Comment by throwaway81523
Comment by throwaway81523 8 days ago
I looked at the CUDA code for Leela Chess Zero and found it pretty understandable, though that was back when Leela used a DCNN instead of transformers. DCNN's are fairly simple and are explained in fast.ai videos that I watched a few years ago, so navigating the Leela code wasn't too difficult. Transformers are more complicated and I want to bone up on them, but I haven't managed to spend any time understanding them.
CUDA itself is just a minor departure from C++, so the language itself is no big deal if you've used C++ before. But, if you're trying to get hired programming CUDA, what that really means is they want you implementing AI stuff (unless it's game dev). AI programming is a much wider and deeper subject than CUDA itself, so be ready to spend a bunch of time studying and hacking to come up to speed in that. But if you do, you will be in high demand. As mentioned, the fast.ai videos are a great introduction.

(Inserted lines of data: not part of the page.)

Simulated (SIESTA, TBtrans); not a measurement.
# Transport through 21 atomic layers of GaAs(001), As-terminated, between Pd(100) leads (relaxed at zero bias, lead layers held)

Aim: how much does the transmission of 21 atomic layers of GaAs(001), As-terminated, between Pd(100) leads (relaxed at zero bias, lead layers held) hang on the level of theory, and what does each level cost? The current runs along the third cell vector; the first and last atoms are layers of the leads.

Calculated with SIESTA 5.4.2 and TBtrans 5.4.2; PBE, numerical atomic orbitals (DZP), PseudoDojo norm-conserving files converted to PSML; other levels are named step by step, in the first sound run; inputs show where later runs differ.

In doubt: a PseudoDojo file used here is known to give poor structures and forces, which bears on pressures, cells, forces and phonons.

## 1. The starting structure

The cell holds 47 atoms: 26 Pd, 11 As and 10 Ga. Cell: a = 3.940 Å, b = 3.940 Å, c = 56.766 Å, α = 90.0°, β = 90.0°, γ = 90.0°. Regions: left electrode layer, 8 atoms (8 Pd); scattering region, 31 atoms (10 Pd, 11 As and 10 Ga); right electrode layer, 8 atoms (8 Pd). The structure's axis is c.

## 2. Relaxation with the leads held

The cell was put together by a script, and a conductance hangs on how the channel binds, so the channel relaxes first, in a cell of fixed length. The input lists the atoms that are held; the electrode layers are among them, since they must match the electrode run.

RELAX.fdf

In the case of games, that means 3D graphics which these days is another rabbit hole. I knew a bit about this back in the day, but it is fantastically more sophisticated now and I don't have any idea where to even start.
This is a great idea! This is the code right' https://github.com/leela-zero/leela-zero
I have two beginner (and probably very dumb) questions, why do they have heavy c++/cuda usage rather than using only pytorch/tensorflow. Are they too slow for training Leela? Second, why is there tensorflow code?